ZooKeeper

This blog is based on the paper required by MIT 6.824 course, which introduces the concepts and usage of ZooKeeper.

Introduction

ZooKeeper is a service for co-ordinating processes of distributed applications, working as the infrastructure of client services. It is the kernel for building more complex coordination primitives at the client, called coordination kernel. The interface exposed by ZooKeeper has the wait-free aspects of shared registers with an event-driven mechanism similar to cache invalidations of distributed file systems. ZooKeeper also provides a per client guarantee of FIFO execution of requests and linearizability for all re- quests that change the ZooKeeper state.

ZooKeeper provides order guarantees for operations: FIFO client ordering of all operations and linearizable writes. And it uses replication to achieve high availability and performance, which allows clients to submit operations asynchronously. Servers process read requests locally, and ZooKeeper uses a watch mechanism to enable clients to cache data without managing the client cache directly.

ZooKeeper Service

ZooKeeper provides a lot of APIs for clients to use, and its client library also manages network connection.

Overview

ZooKeeper provides to its clients the abstraction of a set of data nodes (znodes), organized according to a hierarchical name space. The path of a znode could look like: /app1/p_1. As for the naming rules, when creating a znode, clients could a set a sequential flag to force the sequence value of the newly created znode greater than any other znodes' sequence values under its parent node.

The watch mechanism is also an interesting implementation, because it only informs clients, but clients need to check the changes by themselves. Watches are one-time triggers associated with a session; they are unregistered once triggered or the session closes.

APIs

ZooKeeper provides a lot of different APIs, and they have both a synchronous and an asynchronous version. The ZooKeeper client guarantees that the corresponding callbacks for each operation are invoked in order, and it only uses path to access znodes, instead of handles. Update methods take an expected version number used for validation, but could be ignored.

ZooKeeper holds two guarantees:

Linearizable writes: all requests that update the state of ZooKeeper are serializable and respect precedence (A-linearizability, asynchronous linearizability)
FIFO client order: all requests from a given client are executed in the order that they were sent by the client

For example, the new leader can designate a path as the ready znode, and it deletes the ready znode firstly, and then updates the various configuration znodes, and create ready in the end. In this way, other processes will only use the configuration when that znode exists, to avoid to read partial configuration or configuration under modification. And to avoid process from seeing the ready znode before leader does changes to it, ZooKeeper guarantees that the client will see the notification event before it sees the new state of the system after the change is made.

ZooKeeper provides a sync method to deal this scenario: because read happens locally, if one replica is behind another, it could not see the changes made by its peer on another replica and synchronized to it then. sync causes a server to apply all pending write requests before processing the read without the overhead of a full write.

Examples

ZooKeeper's ordering guarantees allow efficient reasoning about system state, and watches allow for efficient waiting.

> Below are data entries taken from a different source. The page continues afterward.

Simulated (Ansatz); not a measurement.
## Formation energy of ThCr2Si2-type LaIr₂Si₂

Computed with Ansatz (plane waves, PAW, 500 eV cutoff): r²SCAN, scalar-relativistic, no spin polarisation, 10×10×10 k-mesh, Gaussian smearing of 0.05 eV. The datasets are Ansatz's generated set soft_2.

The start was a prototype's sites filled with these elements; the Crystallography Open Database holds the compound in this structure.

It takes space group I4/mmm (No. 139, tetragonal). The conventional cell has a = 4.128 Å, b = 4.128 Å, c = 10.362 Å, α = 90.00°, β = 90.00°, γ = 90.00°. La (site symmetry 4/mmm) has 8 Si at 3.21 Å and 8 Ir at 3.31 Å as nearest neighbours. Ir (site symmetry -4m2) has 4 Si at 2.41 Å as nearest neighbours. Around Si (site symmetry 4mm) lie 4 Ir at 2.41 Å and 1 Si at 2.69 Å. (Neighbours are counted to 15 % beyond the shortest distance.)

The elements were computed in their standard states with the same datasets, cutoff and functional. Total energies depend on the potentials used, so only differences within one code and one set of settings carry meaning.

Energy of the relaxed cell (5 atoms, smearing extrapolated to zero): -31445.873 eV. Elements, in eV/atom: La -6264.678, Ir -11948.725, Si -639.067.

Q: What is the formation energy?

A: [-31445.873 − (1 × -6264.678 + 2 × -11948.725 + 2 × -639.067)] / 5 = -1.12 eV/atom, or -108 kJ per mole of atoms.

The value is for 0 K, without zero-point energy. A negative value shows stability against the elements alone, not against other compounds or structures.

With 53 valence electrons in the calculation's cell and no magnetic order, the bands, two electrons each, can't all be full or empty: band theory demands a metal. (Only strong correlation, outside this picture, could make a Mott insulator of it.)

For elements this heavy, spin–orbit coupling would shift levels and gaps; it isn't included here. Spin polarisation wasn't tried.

Configuration Management: because of watch mechanism, processes will always see the newest configuration
Group Membership: ephemeral nodes allow us to see the state of the session that created the node, which should be under a parent znode and could be retrieved by going through the parent znode's children
Simple Locks: the lock is represented by a znode, and processes are trying to create the znode, and the successful one is recognized to hold the lock
Simple Locks without Herd Effect: following the order of request arrival, each request should create its own represent znode, and the client only watching the znode that precedes the client's znode
Read/Write Locks: write request watches its preceding requests, and read request only watches its preceding write request, all represented by znode
Double Barrier: processes firstly create their ready znodes, and enter barrier together when the number of znodes exceed the threshold; they delete their znodes when finishing their work, and exit altogether when all ready znodes are deleted

ZooKeeper Implementation

ZooKeeper provides high availability by replicating the ZooKeeper data on each server that composes the service. Each ZooKeeper server has a in-memory database, containing the entire data tree. And designers force writes to be on the disk media before they are applied to the in-memory database for recoverability.

Different from Raft, every ZooKeeper server services clients, and clients connect to exactly one server to submit its requests. Clients would read data from its connected server locally, but write requests are forwarded to a single server, called the leader. And other servers are called follower.

Request Processor

To guarantee that the local replicas never diverge, ZooKeeper would transfer every write request into a transaction. To be more specific, ZooKeeper would calculate the state after the request has been applied, and then uses a transaction to capture this state. In this way, version numbers and time stamps could be used for validation.

Atomic Broadcast

All requests that update ZooKeeper state are forwarded to the leader. The leader executes the request and broadcasts the change to the ZooKeeper state through Zab, an atomic broadcast protocol. Zab and ZooKeeper can only work if a majority of servers are correct, because Zab relies on this to decide on a proposal.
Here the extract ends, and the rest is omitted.